Carlyle Shutters Asia Leveraged Finance Group

The Carlyle Group has shut down its Asia leveraged finance group, with six bankers leaving including Managing Director and Group Head Eric Mason, sending a chill through the Asia Pacific loan markets.

Set up in May 2007, the Carlyle Asia Leveraged Finance Unit (CALF) was said by the Washington-based private equity powerhouse to be the first dedicated leveraged finance team among private equity funds in Asia, and was intended to complement the Carlyle Group’s activities in the United States and Europe.

Its sudden closure on Monday led to widespread discussion among bankers in Asia about the reasons for its demise.

Carlyle spokeswoman Dorothy Lee said that the closure was a collective decision between the team and Carlyle.

The decision was made “in light of the current global turmoil and the serious dislocation of the credit capital markets”, Lee said in a brief emailed statement.

Mason, who left JP Morgan to set up the CALF operations in 2007, did not return calls seeking comment.

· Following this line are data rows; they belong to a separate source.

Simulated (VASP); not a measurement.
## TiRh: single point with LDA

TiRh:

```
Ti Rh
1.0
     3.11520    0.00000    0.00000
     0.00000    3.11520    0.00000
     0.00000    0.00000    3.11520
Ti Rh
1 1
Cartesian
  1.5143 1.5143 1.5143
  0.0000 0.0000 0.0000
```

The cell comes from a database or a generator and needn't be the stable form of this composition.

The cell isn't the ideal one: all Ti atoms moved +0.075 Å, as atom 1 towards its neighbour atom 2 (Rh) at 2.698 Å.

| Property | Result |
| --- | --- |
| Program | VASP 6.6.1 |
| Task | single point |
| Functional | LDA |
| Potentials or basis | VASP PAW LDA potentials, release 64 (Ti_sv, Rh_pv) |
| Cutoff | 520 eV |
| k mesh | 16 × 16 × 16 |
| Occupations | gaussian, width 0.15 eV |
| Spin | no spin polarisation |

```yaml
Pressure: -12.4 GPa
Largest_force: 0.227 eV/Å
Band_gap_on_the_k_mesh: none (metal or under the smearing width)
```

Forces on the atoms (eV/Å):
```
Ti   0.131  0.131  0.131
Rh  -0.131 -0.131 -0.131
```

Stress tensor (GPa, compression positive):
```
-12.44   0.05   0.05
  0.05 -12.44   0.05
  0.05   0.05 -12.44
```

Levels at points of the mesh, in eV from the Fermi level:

Bankers at other firms expressed a mixture of surprise and disappointment at the action, but gave different interpretations.

“You’d think you could pick up a lot of assets at or near distressed levels in this market,” said one Hong Kong-based syndication head, expressing his surprise at the closure.

But the same banker added that the area of leveraged finance was seen as carrying greater risk in the current market.

“Anything to do with leverage at the moment has a degree of risk associated with it, not because of interest rates, more to do with business reasons,” he said. “Companies that have been leveraged up might have difficulty in areas such as operating margins or meeting covenants.”

A Singapore-based leveraged finance banker familiar with the group said that the CALF team had strong technical expertise but that Carlyle would only have provided seed funding in order to make hires, get regulatory approvals and establish offices.

He said that the original mission of the fund was to be an institutional investor in primary syndicated loans.

Carlyle’s Lee declined to comment on CALF’s funding.

“It was the first attempt to put a traditional debt fund to work in Asia. It was a continuation of what Carlyle was doing in Europe, but investors for this type of fund are scarce. They ended up looking at mezzanine and secondary debt,” the banker said.

“They were unlucky in their timing,” he said, “and couldn’t raise funds.”


CALF was said by one banking source to have invested in the junior tranches of the 140 billion yen ($1.46 billion) Arysta LifeScience Corp LBO loan in Japan, and the A$2.26 billion ($1.44 billion) Coates Hire Ltd LBO loan in Australia.

Another leveraged finance banker, based in Hong Kong, compared the CALF operations to GSO Capital Partners LP, the buy-side fund The Blackstone Group bought in March this year.

However, GSO manages senior debt funds, hedge funds and mezzanine funds focused on leveraged finance, and its Asia unit has a broad mandate to seek returns across asset classes.

As recently as mid-October a source at GSO said the group had not yet put any money to work in Asia. Its operations in the United States and Europe had found better returns investing in comparable assets in their jurisdictions, he said, but added that this was not a cause for concern for the Asia operation.

Besides Mason, the CALF team comprised Ryoko Kondo, a vice president based in Tokyo, David Balint, a director in Sydney, and in Hong Kong vice presidents Neville Chan and Agnes Kong, and associate Nelson Yuan.

Balint was only hired in July from ANZ to focus on the Australian and New Zealand markets.

Carlyle’s leveraged finance group manages more than $14 billion worth of investments globally in 24 funds. (US$=A$1.5686=96.01 yen)

By Stephen Aldred

(Editing by Tony Munroe and Jon Loades-Carter)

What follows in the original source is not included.